Dissertation Talk: Usable and Efficient Systems for Machine Learning by Doris Xin; Thursday, April 22nd, 10 AM

April 22, 2021

Title: Usable and Efficient Systems for Machine Learning

Speaker: Doris Xin

Advisor: Aditya Parameswaran

Date: Thursday, April 22nd, 2021

Time: 10:00am – 11:00am PST

Location: Zoom https://zoom.us/j/97106237545?pwd=NGdtY1d6WGVJYU1PM2R5T3hDZkt6Zz09

Meeting ID: 971 0623 7545

Passcode: 405841

Abstract:

Machine learning became a key driver for technological advancement in the last decade thanks to major progress in programming interfaces and scalable systems. Libraries such as Scikit-learn and Keras have made it easier to implement machine learning algorithms and applications, while innovations in distributed systems have enabled model training at an unprecedented scale. However, machine learning tooling is far from perfect today; practitioners still face many challenges developing applications powered by machine learning.

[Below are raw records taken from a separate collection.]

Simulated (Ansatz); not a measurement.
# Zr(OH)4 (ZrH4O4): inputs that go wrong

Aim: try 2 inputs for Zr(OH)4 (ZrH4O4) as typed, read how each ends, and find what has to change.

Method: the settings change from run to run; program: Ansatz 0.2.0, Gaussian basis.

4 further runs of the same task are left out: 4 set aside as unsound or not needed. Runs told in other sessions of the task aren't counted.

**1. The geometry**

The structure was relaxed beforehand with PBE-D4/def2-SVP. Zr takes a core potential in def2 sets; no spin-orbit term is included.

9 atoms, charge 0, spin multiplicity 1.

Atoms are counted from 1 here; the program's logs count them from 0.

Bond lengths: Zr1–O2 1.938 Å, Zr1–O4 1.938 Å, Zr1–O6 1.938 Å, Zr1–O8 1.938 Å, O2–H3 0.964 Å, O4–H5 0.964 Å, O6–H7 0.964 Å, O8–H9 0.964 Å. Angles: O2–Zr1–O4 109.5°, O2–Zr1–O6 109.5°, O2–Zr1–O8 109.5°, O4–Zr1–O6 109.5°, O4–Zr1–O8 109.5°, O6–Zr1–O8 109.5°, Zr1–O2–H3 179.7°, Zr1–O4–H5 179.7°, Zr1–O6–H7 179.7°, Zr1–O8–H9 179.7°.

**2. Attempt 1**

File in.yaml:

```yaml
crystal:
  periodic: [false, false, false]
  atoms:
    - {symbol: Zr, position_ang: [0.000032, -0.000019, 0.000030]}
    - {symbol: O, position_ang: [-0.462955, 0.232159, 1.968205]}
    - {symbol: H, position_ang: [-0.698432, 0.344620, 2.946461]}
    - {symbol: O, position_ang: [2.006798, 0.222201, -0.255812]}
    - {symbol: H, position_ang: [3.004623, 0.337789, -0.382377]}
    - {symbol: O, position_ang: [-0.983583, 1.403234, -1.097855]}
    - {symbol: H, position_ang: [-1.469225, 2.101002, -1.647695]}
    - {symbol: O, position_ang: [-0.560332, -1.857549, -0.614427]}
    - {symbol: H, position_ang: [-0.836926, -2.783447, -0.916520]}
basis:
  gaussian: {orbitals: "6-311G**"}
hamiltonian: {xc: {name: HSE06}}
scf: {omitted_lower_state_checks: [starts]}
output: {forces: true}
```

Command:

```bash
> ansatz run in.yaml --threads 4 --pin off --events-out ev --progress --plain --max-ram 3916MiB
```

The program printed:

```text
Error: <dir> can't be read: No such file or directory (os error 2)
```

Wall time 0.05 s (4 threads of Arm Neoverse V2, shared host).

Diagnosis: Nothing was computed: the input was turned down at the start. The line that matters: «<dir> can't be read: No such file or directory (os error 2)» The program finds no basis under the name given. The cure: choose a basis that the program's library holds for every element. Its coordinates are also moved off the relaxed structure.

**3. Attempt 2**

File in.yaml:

This dissertation aims to improve the usability and resource efficiency of systems for developing and productionizing machine learning applications by investigating several directions identified through extensive empirical evidence gathering and analysis. First, we study the applied machine learning literature and execution traces of workflows to understand common practices adopted by practitioners and shed light on the highly iterative process of model development; we present two solutions to accelerate the iterative model development process. Next, we analyze the provenance graph of thousands of production pipelines to uncover latent inefficiencies in the system serving these pipelines; we propose a solution to reduce wasted computation in this system significantly. Finally, we synthesize findings from interviews with current users of automated machine learning tools to examine the role of automation in model development as we look ahead to the future of machine learning developer tools.